TEXAS COURT OF APPEALS, THIRD DISTRICT, AT AUSTIN

NO. 03-09-00237-CV

Juan Enriquez, Appellant

v.

Rissie Owens, Individually, and in her Official Capacity as Chairman, Texas Board of Pardons and Paroles, Appellee

FROM THE DISTRICT COURT OF TRAVIS COUNTY, 345TH JUDICIAL DISTRICT NO. D-1-GN-06-001219, HONORABLE RHONDA HURLEY, JUDGE PRESIDING

MEMORANDUM OPINION

Juan Enriquez, an inmate in the Texas Department of Corrections, appeals from

a final summary judgment that he take nothing on claims he had asserted against appellee

Rissie Owens, individually and in her official capacity as chairman of the Texas Board of Pardons

and Paroles (Owens). In three issues, Enriquez complains of discovery, evidentiary, and records-

sealing orders that preceded the district court’s summary-judgment ruling. Finding no abuse of

discretion or harm from the rulings Enriquez challenges on appeal, we will affirm the district court’s

judgment.

BACKGROUND

Appellant Enriquez was convicted in 1968 of murder with malice and sentenced

to death. After the statutory scheme under which his capital punishment was imposed was declared unconstitutional under the 1972 Furman v. Georgia decision, Enriquez’s sentence was commuted

to imprisonment for life.1

Enriquez filed his present action complaining that the Board improperly reviewed him

for parole in 2006 with a two-thirds vote of the entire body and should have instead acted through

a three-member panel of the board. Enriquez relied on section 508.045 of the government code,

which requires that “[e]xcept as provided by [government code] Section 508.046, board members

and parole commissioners shall act in panels composed of three in matters of: (1) release on parole.”

Tex. Gov’t Code Ann. § 508.045(a) (West 2004). Section 508.046, the exception to

section 508.045’s three-member panel requirement, currently requires a two-thirds “extraordinary

vote” of the entire Board to release on parole an inmate who was convicted of certain sexual offenses

or who is required under section 508.145(c) of the government code to serve 35 calendar years

before becoming eligible for release on parole. See id. § 508.046 (West Supp. 2009). Although

Enriquez does not come within the current language of section 508.046, the Board took the position

that Enriquez is nonetheless governed by a prior version of the statute that required the two-thirds

“extraordinary vote” of the entire Board to parole “an inmate who was convicted of a capital felony.”

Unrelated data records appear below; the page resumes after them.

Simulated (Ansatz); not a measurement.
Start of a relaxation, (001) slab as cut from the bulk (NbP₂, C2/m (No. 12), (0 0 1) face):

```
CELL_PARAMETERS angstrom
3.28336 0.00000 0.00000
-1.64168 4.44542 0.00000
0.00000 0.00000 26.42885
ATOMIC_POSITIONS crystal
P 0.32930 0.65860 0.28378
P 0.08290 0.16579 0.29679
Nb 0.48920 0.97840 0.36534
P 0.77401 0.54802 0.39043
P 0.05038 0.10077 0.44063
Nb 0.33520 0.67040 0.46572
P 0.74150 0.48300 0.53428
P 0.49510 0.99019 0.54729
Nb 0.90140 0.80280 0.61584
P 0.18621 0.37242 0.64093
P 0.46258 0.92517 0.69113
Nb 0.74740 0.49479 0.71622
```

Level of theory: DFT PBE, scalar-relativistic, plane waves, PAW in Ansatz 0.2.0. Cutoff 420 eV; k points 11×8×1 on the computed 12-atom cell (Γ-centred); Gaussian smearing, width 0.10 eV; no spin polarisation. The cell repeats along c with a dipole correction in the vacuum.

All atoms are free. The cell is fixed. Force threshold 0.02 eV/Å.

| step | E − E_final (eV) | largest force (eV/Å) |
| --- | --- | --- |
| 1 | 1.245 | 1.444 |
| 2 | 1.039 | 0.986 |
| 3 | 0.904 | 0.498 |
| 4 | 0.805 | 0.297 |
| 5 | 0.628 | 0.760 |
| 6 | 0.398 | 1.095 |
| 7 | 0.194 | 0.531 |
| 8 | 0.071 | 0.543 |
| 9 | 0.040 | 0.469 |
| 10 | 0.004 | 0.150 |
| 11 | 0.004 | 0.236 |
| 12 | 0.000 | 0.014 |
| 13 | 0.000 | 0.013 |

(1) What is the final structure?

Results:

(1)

See Act of May 8, 1997, 75th Leg., R.S., ch. 165, § 12.01, 1997 Tex. Gen. Laws 327, 418, amended

by Act of May 25, 2005, 79th Leg., R.S., ch. 787, § 3, 2005 Tex. Gen. Laws 2705, 2705 (deleting

reference to inmates convicted of capital felonies); see also Act of May 25, 2005, 79th Leg., R.S.,

ch. 787, § 17, 2005 Tex. Gen. Laws 2705, 2709 (making amendments applicable solely to offenses

1 Enriquez’s filings below reflect that he was also convicted of other murders in the 1960s but has already discharged his sentences for those offenses.

2 committed after effective date and continuing effect of prior law as to felonies committed before

that date). Relevant to the issues he raises on appeal, Enriquez asserted liability theories that

included equal protection violations—he alleged that the Board singled him out based on his

Hispanic ethnicity in reviewing him for parole under section 508.046’s “extraordinary vote”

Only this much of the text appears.